Pranab wears a diplomatic hat on FDI
When Mr Pranab Mukherjee on Tuesday said that India’s foreign direct investment policy was not country-specific, indicating thereby that there was no such ban against Chinese companies investing in India, he was holding forth in his capacity as In...
NEW DELHI: When Mr Pranab Mukherjee on Tuesday said that India’s foreign direct investment policy was not country-specific, indicating thereby that there was no such ban against Chinese companies investing in India, he was holding forth in his capacity as India’s external affairs minister.
His views on the subject might have been somewhat differently articulated were he still the country’s defence minister. As the bureaucratic adage goes, ministers come and go, but what ministries think do not.
It could be argued that the defence ministry under Mr Mukherjee then was making the same argument that the new external affairs minister is now making — keep Chinese foreign direct investment out of key sectors — and implying that restriction should be sector-specific and hence, by implication, not country-specific.
However, the ministry’s opposition to the Chinese bid for developing the Vizhinjam port in Kerala and its comments about the need to keep out Chinese FDI in a National Security Council discussion paper bring out the stark difference between the viewpoints of the two ministries in question.

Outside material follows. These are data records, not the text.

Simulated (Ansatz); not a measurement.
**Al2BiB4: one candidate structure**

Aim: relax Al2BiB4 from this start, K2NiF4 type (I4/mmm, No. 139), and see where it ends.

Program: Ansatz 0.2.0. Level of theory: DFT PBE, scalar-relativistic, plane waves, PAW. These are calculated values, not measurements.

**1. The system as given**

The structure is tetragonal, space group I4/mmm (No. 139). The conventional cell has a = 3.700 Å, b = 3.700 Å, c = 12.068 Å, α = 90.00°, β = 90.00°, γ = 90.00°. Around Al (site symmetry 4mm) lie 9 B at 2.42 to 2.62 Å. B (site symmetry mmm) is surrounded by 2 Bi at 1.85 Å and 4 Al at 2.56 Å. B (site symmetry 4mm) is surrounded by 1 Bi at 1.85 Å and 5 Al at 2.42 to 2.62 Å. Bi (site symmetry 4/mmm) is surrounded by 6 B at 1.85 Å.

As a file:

The NSC discussion paper, which sought application of stricter norms for FDI in order to address some pressing security concerns, recorded the defence ministry’s reservations against allowing access to Chinese companies to such ports that are of strategic importance by nature to the country.
What Mr Mukherjee expressed on Wednesday by saying that “we are inviting everybody (to invest in India)” and that “our policy is not related to any country specifically” was in the same vein as his ministry’s stand put out in the NSC paper.
In a statement that should have pleased the Left, Mr Mukherjee also said that just because one Chinese company was stopped from investing in India, it did not connote that all companies from that country would be denied access. He even sought to downplay the controversy arising out of the NSC’s recommendation.